At some point thereafter, Plein was ousted and Cameron became president. Alpen issued a promissory note for the $30,000 that Cameron had advanced to Alpen, secured by another deed of trust on the property. Then, one of the trade creditors sued Alpen in Thurston County Superior Court. The record does not contain any information about that suit beyond the parties’ brief descriptions, but it evidently involved a number of claims and cross-claims resulting in payment to the creditor who sued and a judgment entered against Alpen in favor of Plein for $45,000, which Plein recorded. In addition, Cameron received all the stock in Alpen.

At this point, the creditors, in order of their secured interests in the log home property, were (1) Columbia, (2) Sunset, (3) the unpaid trade creditors, (4) Cameron, and (5) Plein. Any equity remaining in the property would be that of Alpen.

According to plaintiffs, “around the time the Thurston County suit was being litigated,” the note to Columbia Bank came due and Columbia refused to extend the loan. Clerk’s Papers (CP) at 105. In October 1998, Cameron paid the amount due to Columbia with his personal funds and Columbia endorsed the note to Cameron. In addition, Columbia assigned the beneficial interest in its deed of trust to Cameron. Then, in December 1998, the pivotal transaction in this case occurred. Cameron paid the amount due Sunset, Sunset endorsed the promissory note for this loan to Cameron, and Sunset assigned its beneficial interest in its deed of trust to Cameron.

By these two transactions, Cameron, as beneficiary of the two deeds of trust originally issued to Columbia Bank and Sunset, claimed secured interests in the property superior to all other secured interests. He also continued to have a secured interest junior to the trade creditors based on his loan of $30,000 to Alpen.

*220In October 1999, Cameron, as assignee of the Sunset note, hired attorney Chester Lackey to begin nonjudicial foreclosure proceedings as a result of Alpen’s default on the Sunset note. All of the secured creditors received notice of the foreclosure informing them that the trustee’s sale of the property would be held on March 31, 2000.

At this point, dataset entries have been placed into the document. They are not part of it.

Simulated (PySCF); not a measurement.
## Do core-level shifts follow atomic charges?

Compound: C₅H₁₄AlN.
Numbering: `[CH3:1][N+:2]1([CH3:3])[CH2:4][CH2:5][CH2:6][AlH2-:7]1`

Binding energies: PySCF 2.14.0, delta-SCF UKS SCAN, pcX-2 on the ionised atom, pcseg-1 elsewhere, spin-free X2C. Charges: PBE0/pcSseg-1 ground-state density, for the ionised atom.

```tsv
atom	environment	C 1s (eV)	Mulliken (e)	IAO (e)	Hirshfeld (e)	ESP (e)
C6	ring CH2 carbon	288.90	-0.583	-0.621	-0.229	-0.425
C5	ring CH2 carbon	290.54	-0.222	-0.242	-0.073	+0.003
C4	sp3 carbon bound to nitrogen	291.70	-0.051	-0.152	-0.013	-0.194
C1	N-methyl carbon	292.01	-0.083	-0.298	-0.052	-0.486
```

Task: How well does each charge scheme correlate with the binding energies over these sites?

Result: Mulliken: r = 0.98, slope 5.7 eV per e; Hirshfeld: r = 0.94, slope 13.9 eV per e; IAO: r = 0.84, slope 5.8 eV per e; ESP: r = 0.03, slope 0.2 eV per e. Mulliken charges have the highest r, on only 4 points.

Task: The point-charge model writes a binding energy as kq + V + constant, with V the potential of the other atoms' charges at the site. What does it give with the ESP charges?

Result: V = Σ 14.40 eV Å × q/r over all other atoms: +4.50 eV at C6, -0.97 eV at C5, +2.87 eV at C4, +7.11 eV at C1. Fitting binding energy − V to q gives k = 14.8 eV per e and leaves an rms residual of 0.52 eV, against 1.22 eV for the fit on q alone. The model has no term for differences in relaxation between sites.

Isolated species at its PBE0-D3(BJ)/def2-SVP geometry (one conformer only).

On February 7, 2000, Plein and the trade creditors (hereafter Plein) brought this suit against Cameron and Lackey (hereafter Cameron), seeking a permanent injunction barring the trustee’s sale and a declaration that the deed of trust was void because the underlying debt had been paid, i.e., there was no default on the underlying debt. Plein did not seek a preliminary injunction or any other order restraining the sale. On March 28, three days before the scheduled sale, Plein filed a motion for summary judgment, claiming that undisputed facts showed that Cameron paid off the Sunset note on behalf of Alpen, thus extinguishing the debt. Plein further claimed that he was entitled to an order declaring that his and the trade creditors’ security interests were superior to Cameron’s and that the foreclosure proceedings were void.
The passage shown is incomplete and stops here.